Refiners and commodity market players are being accused of profiting at the expense of retailers and consumers by not passing on the full benefits of lower oil prices.
According to the AA, over the past three weeks the average weekly oil price has fallen 11.8%, from $44.1 a barrel to $38.9. In the same period, the average weekly price of commodity market petrol has fallen 7.1%, from $478 a tonne to $444. However, commodity diesel has fallen 16.2%, from $433 a tonne to $363.
“Despite plentiful stocks of petrol in north-west Europe, the refiners and commodity market players have boosted their profits and deprived UK and European consumers of much of the benefit of falling oil prices,” said AA president Edmund King.
“The market will say that that is the way commodity markets go, but the AA and European motoring organisations argue that their drivers are blind to what is going on. In the US, the failure of lower oil prices to filter through to the pumps was flagged up in November.
“On Tuesday, the Australian Competition and Consumer Commission reported the ‘highest retail margins since monitoring began in 2002’ for road fuel. Why? Because these continents have fuel price transparency.

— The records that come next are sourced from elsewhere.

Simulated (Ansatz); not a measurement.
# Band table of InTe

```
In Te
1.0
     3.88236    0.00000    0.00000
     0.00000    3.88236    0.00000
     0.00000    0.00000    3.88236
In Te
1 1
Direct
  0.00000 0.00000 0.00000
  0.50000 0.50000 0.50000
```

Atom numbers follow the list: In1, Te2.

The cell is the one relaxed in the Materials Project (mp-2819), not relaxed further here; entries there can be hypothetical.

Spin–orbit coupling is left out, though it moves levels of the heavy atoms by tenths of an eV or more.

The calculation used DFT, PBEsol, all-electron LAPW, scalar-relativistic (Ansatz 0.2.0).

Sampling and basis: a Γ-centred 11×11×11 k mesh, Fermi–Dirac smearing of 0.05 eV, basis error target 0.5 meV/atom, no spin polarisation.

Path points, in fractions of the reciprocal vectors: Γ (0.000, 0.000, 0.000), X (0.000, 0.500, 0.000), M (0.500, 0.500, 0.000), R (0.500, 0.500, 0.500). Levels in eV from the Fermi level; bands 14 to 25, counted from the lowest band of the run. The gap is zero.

“On the 7 December, the EU dropped its probe into fuel-price manipulation. The one thing they could have done, which is what European motoring organisations representing 35 million drivers asked them to do in 2011, was create fuel price transparency. Not only would it have given drivers a realistic prediction of where pump prices should be and where they might go, but it would have provided retailers with the same basis from which to argue their case.
“The £1 a litre going into Christmas is spectacularly good news for drivers but, when that oil price starts to go back up and the commodity market heats up again, UK drivers could do with more than supermarket goodwill to protect their interests and their pockets.”